Grants:Project/Rapid/CAWI (Concept sampling & assessment of Wikidata and Wiktionary)

From Meta, a Wikimedia project coordination wiki
statusNot Funded
Marco Ciaramella/CAWI
Assessment of Wiktionary and Wikidata in relation to a sampling of concepts (entities) extracted from ST (scientific and technical) sources.
targetWikidata, Wiktionary
start dateApril 2
end dateMay 2
budget (local currency)1.700 Eur
budget (USD)1,928.82 USD
grant typeindividual
granteeMarco Ciaramella

Project Goal[edit]

Assessment of high-quality dictionaries

Project Plan[edit]


Tell us how you'll carry out your project. What will you and other organizers spend your time doing?

I will work in an individual research activity. The planned elapsed time for the project is 4 weeks, half time (I would be on partial leave from work and I will not paid by my company for this leave). I will use samples of Scientific and Technical (ST) terms extracted from the literature (open documents) and I will analyze the coverage and quality of these sample terms in Wiktionary and in Wikidata. This analysis has the objective of identify differences between Wiktionary and Wikidata. These differences in the future can be used also to implement an automatic procedure to mutually enrich Wikidata and Wiktionary terms, taking also into account Wikipedia: this evolution in any case will be proposed only after this evaluation quick project.

How will you let others in your community know about your project (please provide links to where relevant communities have been notified of your proposal, and to any other relevant community discussions)? Why are you targeting a specific audience?

I will keep constant relations with the research community by the Wiki-research-l mailing list: There are two kind of audiences: a) the research community around Wikimedia, mainly in Natural Language technologies; b) Wikimedia users for Scientific and Technical terms.

What will you have done at the end of your project? How will you follow-up with people that are involved with your project?

The deliverable will be an open publishing paper (also peer-reviewed) to present the results of this project, discussing i.e. the differences for the coverage and quality of terms between Wikidata and Wiktionary for sampled terms in Scientific and Technical literature, which are both relevant for some users and challenging from scientific point of view (large presence of neologisms). The value-added for Wikimedia projects will be a baseline for future evolutions for Wiktionary/Wikidata in Science and Technical area. Such paper will be indexed from Google Scholar and shared and discussed Wiki-research-l mailing list also after the end of the project.


How will you know if the project is successful and you've met your goals? Please include the following targets and feel free to add more specific to your project:

The final report published as a paper will document results for a significant sample of ST terms (at least 1K terms for different ST domains).
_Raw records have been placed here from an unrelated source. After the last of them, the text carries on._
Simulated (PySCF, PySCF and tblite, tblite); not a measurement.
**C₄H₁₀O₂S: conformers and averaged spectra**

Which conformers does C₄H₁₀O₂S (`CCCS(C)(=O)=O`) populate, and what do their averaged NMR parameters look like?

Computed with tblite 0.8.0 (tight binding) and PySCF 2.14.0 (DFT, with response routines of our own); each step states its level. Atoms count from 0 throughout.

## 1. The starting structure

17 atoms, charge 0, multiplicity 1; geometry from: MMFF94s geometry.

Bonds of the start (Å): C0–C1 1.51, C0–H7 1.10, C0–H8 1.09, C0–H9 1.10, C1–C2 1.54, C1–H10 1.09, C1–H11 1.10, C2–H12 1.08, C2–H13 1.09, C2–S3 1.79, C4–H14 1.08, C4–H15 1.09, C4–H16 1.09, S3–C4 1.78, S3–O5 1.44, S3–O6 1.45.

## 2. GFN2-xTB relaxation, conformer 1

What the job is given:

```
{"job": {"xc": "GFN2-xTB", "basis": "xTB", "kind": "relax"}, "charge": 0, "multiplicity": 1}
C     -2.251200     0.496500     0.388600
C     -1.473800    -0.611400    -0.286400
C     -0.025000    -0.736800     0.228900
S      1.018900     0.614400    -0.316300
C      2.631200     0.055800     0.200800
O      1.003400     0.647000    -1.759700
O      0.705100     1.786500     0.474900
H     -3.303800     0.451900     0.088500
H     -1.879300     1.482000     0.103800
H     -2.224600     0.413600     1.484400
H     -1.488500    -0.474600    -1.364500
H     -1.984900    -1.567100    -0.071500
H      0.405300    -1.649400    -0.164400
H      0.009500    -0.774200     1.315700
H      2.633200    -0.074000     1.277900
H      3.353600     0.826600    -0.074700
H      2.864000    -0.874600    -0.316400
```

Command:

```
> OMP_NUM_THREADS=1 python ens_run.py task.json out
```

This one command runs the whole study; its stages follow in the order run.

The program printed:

What resources do you have? Include information on who is the organizing the project, what they will do, and if you will receive support from anywhere else (in-kind donations or additional funding).

I will work leveraging on my experience on natural language processing engineer (see scholar: and Wikimedia contributor since 2005.

What resources do you need? For your funding request, list bullet points for each expense:

  • The planned elapsed time for the project is 4 weeks, I will work for this project half time. In the project time I will on leave from work and I will not paid by my company for this leave. Hence, I ask a partial reimbursement (1,928.82 USD) for this activity (a total reimbursement in fact would be 2500 USD).